Keeping Legal Costs Down
Do the necessary work and provide all the available information to the lawyer at the beginning of the case.
This is probably the most important factor in keeping legal costs down. Clients are keen to get recovery action started and get the money in their bank but are not always prepared to spend the time and effort required to give their lawyer all the available information.
Make sure that you give your lawyer all available information include information that might not assist your case. Your lawyer will advise you on how best to deal with the case in total.
Without all the available information, the lawyer may not draft the claim completely and it may need to be changed later in the court process. This involves additional cost.
Without all the available information, the defendant may raise issues that are not relevant or could be explained had the available information been provided. Dealing with this situation involves additional cost.
If all the available information is provided, this demonstrates to the defendant that we have a strong case and are ready to proceed from the outset. Often, the presentation of a complete case at the beginning will have the effect of changing the defendants view about whether or not a defence will be successful. It makes defendants more likely to settle and it earlier stage thus saving our client costs.
Give the lawyer the documents and information in a format that can be easily dealt with.
Not only is it important to provide all the available information but provided that information in a way that suits your lawyer.
Time spent by your lawyer in organising documents, getting copies that are legible from you, transcribing your handwritten notes into electronic format etc will all add cost to the process.
Respond quickly to requests for action.
In litigation, the perception of a party as being well organised, well financed and keen to take the litigation through to an end plays a big role in obtaining a good settlement outcome.
Further, if your lawyer has to chase you more than once, this will add cost to the process.
Be wary about general discussions. Concentrate on the next step of the litigation.
Litigation is a very uncertain process. It is only natural that clients (who are generally unfamiliar with the process) want to understand what is about to happen and what might happen in the future. Discussions with your lawyer that look too far into the future can be wasted time. Because of the uncertain nature of the litigation process, it is very difficult for lawyers to know what is likely to happen past the next step or two in the litigation process. Often the direction to be taken will depend on the response by the other party to the step in the litigation process currently being taken.

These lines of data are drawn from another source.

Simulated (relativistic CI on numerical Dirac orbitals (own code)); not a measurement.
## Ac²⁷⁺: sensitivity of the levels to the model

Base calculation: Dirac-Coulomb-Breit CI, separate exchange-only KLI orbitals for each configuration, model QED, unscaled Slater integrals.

For example, you may want to have a discussion with your lawyer at the beginning of a matter about the various options available if you have a court order in your favour but the defendant does not pay. You might find (to your surprise) that the defendant does pay at an earlier stage and therefore the time spent in such a discussion is completely wasted.
Discussions with your lawyer will usually be at a cost to you and you need to find a balance between getting all the appropriate information to make a decision in the case and spending unnecessary time in discussions about possible circumstances – especially where those circumstances are unlikely to arise or far in the distance. Striking this balance is not always easy and you need to be guided by your lawyer as to what considerations are important.
Especially with debt recovery litigation where the claim does not have an apparent defence, it is often less expensive to take the initial step in the litigation by issuing the claim in an appropriate court that it is to discuss what might happen if you do this.
As a general recommendation, for debt recovery litigation, E C Legal prefers that there is a general consideration of the ability of the defendant to pay the amount of the likely court order at the beginning of the claim. If the defendant appears to be able to pay the likely court order (and this is often little more than an educated guess) then the discussions on the course of the litigation should be kept to the next step and its cost.
Have trading terms that allow recovery of solicitor / client costs.
If your litigation concerns the claim by your business against one of your customers, it is possible to include a term in your standard trading terms and conditions that allow you to recover all your costs from your customer who is now the defendant in the litigation. Without such a term in the trading terms and conditions, you will be usually be limited to recovery of the party / party costs.
If you need your current trading terms and conditions checked or new standard trading terms and conditions created specifically for your business, please contact your eCollect account manager who will explain the service provided by eCollect and E C Legal together for this purpose.
Instruct the lawyer to make formal offers for settlement at the earliest possible opportunity.
One of the important fact is that a court will take into account when considering how to exercise its discretion on the question of costs is whether or not a party has accepted a reasonable offer during the litigation process.
There are a few different ways that a lawyer can make a formal offer of settlement that creates a risk to the party receiving the settlement offer of an adverse costs outcome if the offer is not accepted.
In general terms, E C Legal recommends making a good offer early in the process using one of the formal methods.